The German Trio Does It Again!
One of the biggest and most promising names in fuzz, retro-rockers Kadavar, from Berlin, Germany, have raised the bar when it comes to album releases. With a perfect winning streak marked by three amazing efforts, the power trio established a characteristic sound we now can recognize by a single guitar strum. But, with their fourth release, “Rough Times”, Lupus, Tiger and Dragon stepped outside of their comfort zones and experimented like never before.
How is the sound ?
This collection of 10 songs starts off heavy. Heavier than they’ve ever been. The opening track, “Rough Times“, begins with a punch in the teeth marked by Dragon’s aggressive distorted bass riff, complemented by some of Tiger’s heaviest drumming since their debut. The uptempo urgency of the verses makes way for one of the album’s greatest moments by the end of the track, with Lupus’s psychedelic vocals accompanied by a simple but powerful riff that blends right into the next song – “Into The Wormhole” – a slow, bluesy and doomy piece with a simple riff marked by the loudest bass you’ll hear all day. And then it’s the album’s highest moment: “Skeleton Blues“, a perfectly balanced song that takes all we love about Kadavar and boosts it up a notch. The heavy verses and spacy chorus show us the diversity this band is capable of as you’re quickly taken from a mood to another in an organic and natural way. There’s so much to love about “Skeleton Blues“, you’ll find something new with every listen.

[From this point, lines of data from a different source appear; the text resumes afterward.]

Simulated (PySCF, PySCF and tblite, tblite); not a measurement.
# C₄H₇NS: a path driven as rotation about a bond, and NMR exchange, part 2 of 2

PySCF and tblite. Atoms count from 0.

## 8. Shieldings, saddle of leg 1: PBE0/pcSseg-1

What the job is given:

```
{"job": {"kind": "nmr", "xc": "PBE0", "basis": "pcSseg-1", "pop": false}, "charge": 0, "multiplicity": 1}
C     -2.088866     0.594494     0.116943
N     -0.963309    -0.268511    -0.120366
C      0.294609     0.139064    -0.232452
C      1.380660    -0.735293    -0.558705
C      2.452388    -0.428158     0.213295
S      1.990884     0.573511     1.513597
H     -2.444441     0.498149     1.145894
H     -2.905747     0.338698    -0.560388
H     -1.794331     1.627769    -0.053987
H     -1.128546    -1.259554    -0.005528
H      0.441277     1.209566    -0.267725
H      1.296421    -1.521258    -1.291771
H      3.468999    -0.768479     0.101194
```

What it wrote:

After these three first tracks you’ll notice a change of atmosphere for Rough Times as the mix comes back to more familiar ground for the band, evident by the cleaner bass tone. The lead single, “Die Baby Die“, seems like it could have come straight out of their last album, Berlin, reminding us of songs like “Pale Blue Eyes” and “Stolen Dreams“. But that throwback is quickly over as “Vampires” begins. One of the most modern-sounding tracks Kadavar ever recorded, “Vampires” presents calm and eerie verses and a catchy, radio-friendly chorus that will certainly divide opinions. “Tribulation Nation” is no different: a spacy track with a strong 80’s vibe that will be met with really distinctive reactions.
The seventh track, “Words of Evil“, was presented before as a Scion AV exclusive single but trust me – like “Into The Night” before it, this one got a lot better. Not a little. A lot. Easily one of the standouts on the album, “Words of Evil” must be a staple in every setlist throughout the Rough Times tour. I can’t say the same about “The Lost Child“, though. The longest track on the album, with almost 6 minutes, it’s also the biggest departure Kadavar has even made from their characteristic sound, with keyboards and samplers along its verses giving the listener a strange, uncomfortable feeling.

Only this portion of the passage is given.